Graphic and web designers are always throwing around typography terms that might confuse the general public. Anyone outside the world of design and type might even consider the terms s foreign language. Also, there are several typography terms that are misunderstood or confused, even by amateur designers.
Put simply, typography refers to the appearance of text. It is an umbrella term for describing the font and the characters’ weight, height, orientation, color, and size.
Now you know what typography means, let’s move on to clearing some of the confusion by clearly outlining the commonly misunderstood terms.
Typeface and font
Most people interchangeably use these terms, but they don’t mean the same. A lot of times, people are referring to typeface, but they are saying fonts. If you make the same mistake, you need to stop right now.
A typeface is the design or style of a set of characters like Bodoni, Helvetica, or Times Roman. The method or technology used to reproduce these typefaces is called font.
Today, digital fonts are created using font production tools. Therefore these fonts are called software. Before digital technology came into being, font referred to the film into which the typeface was imprinted. Moreover, each point size of any given typeface is considered a different font.
Readability and legibility
Readability and legibility mean the ease of reading, but the terms aren’t synonymous. Readability is the typeface arrangement, and legibility is the typeface design.
The characteristics of the typeface design determine its legibility, and it includes the width, character shapes, x-height, the size of the counters, stroke contrast, and weight. These contribute toward helping designers distinguish one letter from the other.

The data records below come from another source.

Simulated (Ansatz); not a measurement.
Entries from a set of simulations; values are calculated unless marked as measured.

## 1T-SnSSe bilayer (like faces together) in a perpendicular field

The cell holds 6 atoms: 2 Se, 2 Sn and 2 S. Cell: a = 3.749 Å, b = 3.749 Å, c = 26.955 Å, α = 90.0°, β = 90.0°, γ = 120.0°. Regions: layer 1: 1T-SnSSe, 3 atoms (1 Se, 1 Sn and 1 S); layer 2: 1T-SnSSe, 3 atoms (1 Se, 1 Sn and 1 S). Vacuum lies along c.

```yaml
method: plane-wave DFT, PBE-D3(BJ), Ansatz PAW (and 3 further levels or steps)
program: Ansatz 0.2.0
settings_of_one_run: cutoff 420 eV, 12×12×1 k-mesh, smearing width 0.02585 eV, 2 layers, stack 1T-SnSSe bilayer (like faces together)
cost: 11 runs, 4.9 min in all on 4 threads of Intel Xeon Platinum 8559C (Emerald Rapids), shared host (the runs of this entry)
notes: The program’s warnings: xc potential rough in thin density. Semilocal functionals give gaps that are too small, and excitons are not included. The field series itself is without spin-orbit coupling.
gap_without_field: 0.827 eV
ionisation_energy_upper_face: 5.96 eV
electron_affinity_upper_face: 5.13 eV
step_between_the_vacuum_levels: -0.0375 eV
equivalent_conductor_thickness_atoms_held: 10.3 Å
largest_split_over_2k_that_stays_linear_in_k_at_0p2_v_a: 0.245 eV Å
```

On the other hand, readability refers to how the type is arranged or set. The factors impacting readability are line spacing, font size, word spacing, letter spacing, alignment, and line length.
Glyph and character
Glyphs refer to the character’s specific design, shape, or representation. On the other hand, a character refers to the symbol representing a letter.
Characters can be represented by several glyphs that are set in varied typefaces. Besides, one character can be represented with more than one glyph. If you are a Mac user and need to find any glyph, you can consider installing the Glyphfinder. You will instantly have access to over 34,000 characters. You can consider downloading Holdkey if you are a Windows user.
The classifications of typography
You can choose from thousands of font types when it comes to typography classifications. It is essential to know the typical characteristics to convey your requirements to the design team. The standard typography classifications are mentioned below.
- Serif typefaces are quite common, and they have embellishments. These embellishments project from the end of each stroke of the characters.
- Script fonts and typefaces resemble hand lettering styles, and they range from elegant calligraphy to casual cursive.
- Sans serif typefaces are without embellishments.
- Decorative typefaces are intended for display, and they are also called display typefaces. They have an unrestrained and unconventional appearance. They are typically used in headers.
Few more typography terms that you ought to know if you want to step into the world of design or need to discuss with your team of designers regarding an upcoming project. Knowing these terms will aid you in explaining your design visions to your team.
- Kerning: The spacing between two characters is known as kerning. The characters might be punctuation, numbers, or letters. In graphic design software, the default setting for kerning works well, but there might be instances when you need the text to have more space between them for improved readability. It is crucial to remember kerning isn’t mathematical, and it is about perception.
- Leading: The space between two baselines in the text body is leading. The term comes from when typewriters were used, and the lines were separated using pieces of lead. Enhancing leading value will provide you with more breathing room for your text and make it appear better. The overall readability might also improve.
- Tracking: Letter spacing or tracking refers to the spaces between characters in a group text. The space between these characters is typically fixed, and if you increase the tracking space, the density of the typeface will reduce. Usually, tracking helps designers make the lengths of lines appear even.
- Alignment: Typically, alignment refers to the arrangement of the characters in a straight line. You can choose to align your text according to the preferred reading experience. It can be right, left, center, or even justified.
The bottom line
Typography terms are usually misunderstood and misused by people outside of the design world. The guide should have cleared up a few terms for you to discuss with your design team like a pro and get your work done as you had pictured.